13:28, 22 May 2018 Kaganer (talk | contribs) m . . (52,758 bytes) (+3) . . (thank) - https://meta.wikimedia.org/w/index.php?title=Privacy_policy&diff=18066512&oldid=18063747
It is not clear to me what could have caused such a high number of simultaneous queries for MessageCollection::loadReviewInfo, but it is easy to understand that if they start piling up it goes very fast downhill from there.
MessageGroupStats::clearGroup( $id ); MessageGroupStats::forGroup( $id );
I am not 100% sure how transactions work in the job queue, but if these two are not executed inside the same transaction, there could be a brief moment where stats are missing and many simultaneous page views to Privacy_policy could trigger a bunch of MessageCollection::loadReviewInfo before any one of them completes and the result is cached for subsequent edits.
Other possibility is that someone would have been spamming Special:Translate that does not use a cache, or someone would have been explicitly purging the translation stats cache for the page (possibly many times).
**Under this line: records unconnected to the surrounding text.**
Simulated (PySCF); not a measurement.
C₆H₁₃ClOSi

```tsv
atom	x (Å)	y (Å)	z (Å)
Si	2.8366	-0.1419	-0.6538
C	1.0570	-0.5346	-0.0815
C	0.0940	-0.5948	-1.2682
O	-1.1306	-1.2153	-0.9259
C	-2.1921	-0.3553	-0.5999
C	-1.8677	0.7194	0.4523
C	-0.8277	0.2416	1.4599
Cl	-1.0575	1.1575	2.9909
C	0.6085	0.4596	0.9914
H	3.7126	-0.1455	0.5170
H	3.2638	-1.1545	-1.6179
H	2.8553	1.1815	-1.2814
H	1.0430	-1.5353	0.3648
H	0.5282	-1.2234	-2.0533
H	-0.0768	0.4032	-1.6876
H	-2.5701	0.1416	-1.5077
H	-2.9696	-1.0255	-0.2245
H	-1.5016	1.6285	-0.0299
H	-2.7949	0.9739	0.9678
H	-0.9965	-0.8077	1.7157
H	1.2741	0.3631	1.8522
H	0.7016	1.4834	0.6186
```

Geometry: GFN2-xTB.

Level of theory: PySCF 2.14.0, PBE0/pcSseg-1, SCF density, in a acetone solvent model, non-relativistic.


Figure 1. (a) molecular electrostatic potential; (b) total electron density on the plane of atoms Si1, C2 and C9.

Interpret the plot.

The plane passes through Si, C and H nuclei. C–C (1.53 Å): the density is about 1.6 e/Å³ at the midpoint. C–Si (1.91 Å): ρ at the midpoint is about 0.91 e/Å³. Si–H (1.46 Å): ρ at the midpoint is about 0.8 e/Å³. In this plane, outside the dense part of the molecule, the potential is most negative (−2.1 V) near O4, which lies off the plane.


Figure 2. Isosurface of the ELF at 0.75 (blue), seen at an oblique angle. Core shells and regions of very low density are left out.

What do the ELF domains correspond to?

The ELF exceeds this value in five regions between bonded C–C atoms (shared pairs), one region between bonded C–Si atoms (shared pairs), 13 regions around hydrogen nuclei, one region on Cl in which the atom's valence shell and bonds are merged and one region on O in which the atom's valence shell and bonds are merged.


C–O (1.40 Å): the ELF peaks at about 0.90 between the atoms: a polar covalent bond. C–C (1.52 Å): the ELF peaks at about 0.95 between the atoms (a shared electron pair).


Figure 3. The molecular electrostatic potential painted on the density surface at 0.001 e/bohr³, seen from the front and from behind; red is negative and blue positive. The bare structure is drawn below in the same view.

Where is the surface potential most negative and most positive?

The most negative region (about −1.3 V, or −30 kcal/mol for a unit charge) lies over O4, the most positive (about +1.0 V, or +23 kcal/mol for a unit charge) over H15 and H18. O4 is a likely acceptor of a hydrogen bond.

Looking at logstash, I see these queries from a handful of IPs and some without IP/name (JobQueue I assume). It doesn't have stacktraces or request URLs in those slowquery log entries, but the DBPerformance has and it shows a lot of direct page views or renderings of the page through API. Querying for a particular ip I see A LOT of varnishslowlog entries... it seems possible that some kind of bot (or even multiple of them) have been hitting that page hard.
Anyway, Jaime has correctly identified that the query is not using a index. translate_reviews has an index on (trr_user, trr_page, trr_revision) but that particular query is only specifying trr_page and trr_revision. Doing a grep inside Translate, I only found one other place where this table is accessed: ApiTranslationReview, which does an insert with all values provided. This leads me to think that we should swap the order of columns in the unique index to (trr_page, trr_revision, trr_user) to make it usable for the query in MessageCollection.
You responded shortly before I left for vacation, and it seems people have been waiting for me to come back to fix this. I will start working on this by adding the missing index and exploring the other measures discussed.
I consider that sufficient work has been done to close this task. I propose the follow-up work to avoid stampedes to be done in a separate task (T134252: Avoid "Lock wait timeout exceeded" from MessageGroupStats::clear seems suitable) and to be scheduled independently.